The side to side movements you noticed behind a vehicle could be from the turbulences.
If you go to airtab website, they model the wake / airflow behind a truck as rolling -erh- tornadoes comming from one side after the other...
As far as I understand, vortices are used to virtually extend a surface, so that the laminar flow keeps going after the surface has ended.
[I may be wrong but i'll keep going
]
Behind a car, like a spoiler, it avoids having the laminar flow from wrapping back down on the trunk. It creates an air hole behind around which the laminar air flows, hopefully to meet gracefully. The goal is for the virtual shape of car+hole to be similar to a teardrop.
Between parts of the vehicle that don't have a nice laminar flow, the vortices can help the laminar air skip from one surface to another. This creates an air depression, but avoids the laminar flow to just hit the next surface head on and break into a massive turbulence.

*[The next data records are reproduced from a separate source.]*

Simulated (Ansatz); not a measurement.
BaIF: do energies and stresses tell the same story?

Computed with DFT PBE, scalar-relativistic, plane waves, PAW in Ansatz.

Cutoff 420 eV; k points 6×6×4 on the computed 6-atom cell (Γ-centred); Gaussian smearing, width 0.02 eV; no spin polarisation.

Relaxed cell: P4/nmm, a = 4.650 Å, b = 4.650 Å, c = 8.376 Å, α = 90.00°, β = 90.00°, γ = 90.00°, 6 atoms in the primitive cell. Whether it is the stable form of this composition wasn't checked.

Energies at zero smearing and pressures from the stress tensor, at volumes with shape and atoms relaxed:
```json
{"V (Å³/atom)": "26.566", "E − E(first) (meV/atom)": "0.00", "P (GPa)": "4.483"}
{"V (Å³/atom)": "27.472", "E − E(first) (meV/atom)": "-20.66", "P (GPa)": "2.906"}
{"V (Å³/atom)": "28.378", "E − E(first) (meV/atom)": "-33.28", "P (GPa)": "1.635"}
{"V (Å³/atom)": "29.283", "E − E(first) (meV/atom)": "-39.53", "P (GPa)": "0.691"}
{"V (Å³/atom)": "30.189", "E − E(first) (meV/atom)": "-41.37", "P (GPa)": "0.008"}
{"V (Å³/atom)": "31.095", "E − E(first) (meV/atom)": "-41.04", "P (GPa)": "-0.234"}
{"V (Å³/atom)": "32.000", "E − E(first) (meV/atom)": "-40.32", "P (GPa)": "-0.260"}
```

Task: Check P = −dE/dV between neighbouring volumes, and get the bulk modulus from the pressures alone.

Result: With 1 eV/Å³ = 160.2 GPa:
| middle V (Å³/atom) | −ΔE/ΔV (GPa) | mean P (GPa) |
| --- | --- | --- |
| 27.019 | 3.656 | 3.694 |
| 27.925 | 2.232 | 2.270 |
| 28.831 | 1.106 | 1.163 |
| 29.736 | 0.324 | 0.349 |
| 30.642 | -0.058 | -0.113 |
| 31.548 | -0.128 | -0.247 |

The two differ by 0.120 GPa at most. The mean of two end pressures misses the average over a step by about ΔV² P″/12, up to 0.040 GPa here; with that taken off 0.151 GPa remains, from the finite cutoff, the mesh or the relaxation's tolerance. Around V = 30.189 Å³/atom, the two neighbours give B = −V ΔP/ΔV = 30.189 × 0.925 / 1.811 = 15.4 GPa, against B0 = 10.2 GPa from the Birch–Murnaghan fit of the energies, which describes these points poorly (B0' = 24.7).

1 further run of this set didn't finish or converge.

So in conclusion, you could try to use vortex generators to replace your failed attempt to do a spoiler on the top of the cab. With some luck it could extend the airflow past your bed, and so that's where you want your tuft.
What to expect IMHO:
The tuft will shake severely and fuzz where the airflow contacts the bed cover. Before that the tuft should be not moving or moving slowly randomly. If you achieve laminar on your cover, they'll line up, but that's unlikely, even with the vortex generators. Instead I suspect you'll see all the tuft move lazylly around as they would all be in the quiet air bubble. The laminar flow should be around that bubble.
The only exception where I'd expect turbulence is where the sides of the bed, where the air probably would enter wrapping around the sides.
The bubble should become a virtual bed cover like the wood one (I think) you were thinking of putting which slopes down from the top of your cab to the end of the bed.